About Tone Ladder
Tone Ladder exists because most digital colour systems are built around a very narrow idea of what colour variation looks like. We lighten, we darken, we maybe tweak saturation — and we accept the results even when they feel flat or slightly wrong.
This tool explores an alternative approach: generating colour ramps as if they were being seen under coloured light, rather than simply scaled toward white and black.
Scaling colour vs lighting colour
Most colour tools build tonal ramps by scaling a colour towards white and black. The maths are tidy and the results are predictable — and, if you look closely, a little dead. Every step is the same hue at a different brightness.
Real light doesn’t behave like that. A warm light shifts highlights towards amber and pushes shadows towards blue-violet. A cool light does the reverse. Painters have worked with this for centuries: you don’t just add white for a highlight, you change the hue. Temperature and value move together, and that interplay is a big part of what makes colour feel lit rather than merely adjusted.
Tone Ladder tries to encode that behaviour. Give it a base colour and a light temperature, and it generates a ramp where steps respond to that light — not just lighter/darker, but gently shifting in hue the way a surface would under coloured illumination.

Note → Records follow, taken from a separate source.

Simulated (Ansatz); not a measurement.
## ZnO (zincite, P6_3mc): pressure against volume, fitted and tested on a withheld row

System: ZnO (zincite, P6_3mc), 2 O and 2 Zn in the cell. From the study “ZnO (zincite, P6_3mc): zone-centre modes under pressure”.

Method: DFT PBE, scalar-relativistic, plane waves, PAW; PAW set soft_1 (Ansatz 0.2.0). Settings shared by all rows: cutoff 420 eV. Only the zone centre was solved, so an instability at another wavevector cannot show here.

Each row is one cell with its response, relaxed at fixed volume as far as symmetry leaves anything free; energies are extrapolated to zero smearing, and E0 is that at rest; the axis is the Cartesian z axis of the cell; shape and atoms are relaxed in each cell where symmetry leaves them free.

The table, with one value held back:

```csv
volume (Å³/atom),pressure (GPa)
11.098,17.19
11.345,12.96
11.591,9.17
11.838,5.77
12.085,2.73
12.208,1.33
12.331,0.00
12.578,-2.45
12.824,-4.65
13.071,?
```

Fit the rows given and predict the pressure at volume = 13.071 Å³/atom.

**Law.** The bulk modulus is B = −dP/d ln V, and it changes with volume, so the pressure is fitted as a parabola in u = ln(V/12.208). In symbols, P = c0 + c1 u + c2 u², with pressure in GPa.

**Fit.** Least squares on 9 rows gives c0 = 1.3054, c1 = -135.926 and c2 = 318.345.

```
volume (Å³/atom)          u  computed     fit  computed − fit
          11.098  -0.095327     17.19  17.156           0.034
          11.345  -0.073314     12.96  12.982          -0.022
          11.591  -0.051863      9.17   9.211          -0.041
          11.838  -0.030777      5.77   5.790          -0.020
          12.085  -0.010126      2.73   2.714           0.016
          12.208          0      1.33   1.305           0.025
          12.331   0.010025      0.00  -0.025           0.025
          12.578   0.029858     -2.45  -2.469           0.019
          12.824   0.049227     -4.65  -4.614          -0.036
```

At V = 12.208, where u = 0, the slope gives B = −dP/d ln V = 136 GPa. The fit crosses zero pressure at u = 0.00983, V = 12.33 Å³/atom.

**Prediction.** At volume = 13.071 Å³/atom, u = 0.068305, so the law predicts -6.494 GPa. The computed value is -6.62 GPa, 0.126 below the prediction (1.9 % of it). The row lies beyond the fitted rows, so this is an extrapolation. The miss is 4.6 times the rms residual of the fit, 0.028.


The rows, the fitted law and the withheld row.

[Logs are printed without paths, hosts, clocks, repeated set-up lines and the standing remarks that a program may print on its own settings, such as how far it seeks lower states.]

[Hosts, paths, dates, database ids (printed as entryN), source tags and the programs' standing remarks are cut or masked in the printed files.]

Temperature as a design control
The idea behind Tone Ladder is to borrow some theory from the art world and see whether it can lead to more expressive, engaging colour. We introduce lighting temperature to the ramp generation process, but rather than allow light to be any colour, we've mapped it on a scale of warm to cool.
- Warm temperature: warmer highlights, cooler shadows.
- Cool temperature: cooler highlights, warmer shadows.
- Neutral temperature: a clean tonal ramp with no hue shift.
Temperature sets the direction, and the strength (how far you move the slider in either direction) sets how much of that temperature shows up in the ramp. Push it gently and the shifts are subtle. Push it harder and the colour starts to travel.
In Conservative mode you’ll usually get subtler, more UI-friendly variants. In Painterly mode the shifts are more obvious — and if it gets weird, you can always pull the strength back.Your base colour always sits at the midpoint, unchanged. Everything else is the tool’s interpretation of how light behaves around it.
Perceptual spacing
There’s a subtler issue with conventional ramps: even if the lightness steps are mathematically even, they don’t always look even. The eye doesn’t experience lightness, chroma, and hue separately — a step that shifts hue and saturation can feel larger than one that only changes brightness.
Tone Ladder measures perceptual distance between steps (using OKLab) and redistributes them so the ramp reads as evenly stepped to the human eye.
Seeing weird hues?
Some tone ladders will feel surprising or uncomfortable — a blue under warm light can develop violet shadows; a yellow under cool light can go olive in the darks. That’s often the colour theory showing its hand, and sitting with it is part of building intuition.
Not every output will be usable, and that’s fine. Sometimes the most valuable thing a ramp can do is show you a relationship you wouldn’t have reached by hand — even if you end up dialling the temperature back towards neutral.
And if something feels wrong in a way that seems genuinely broken rather than merely unfamiliar, that’s worth investigating.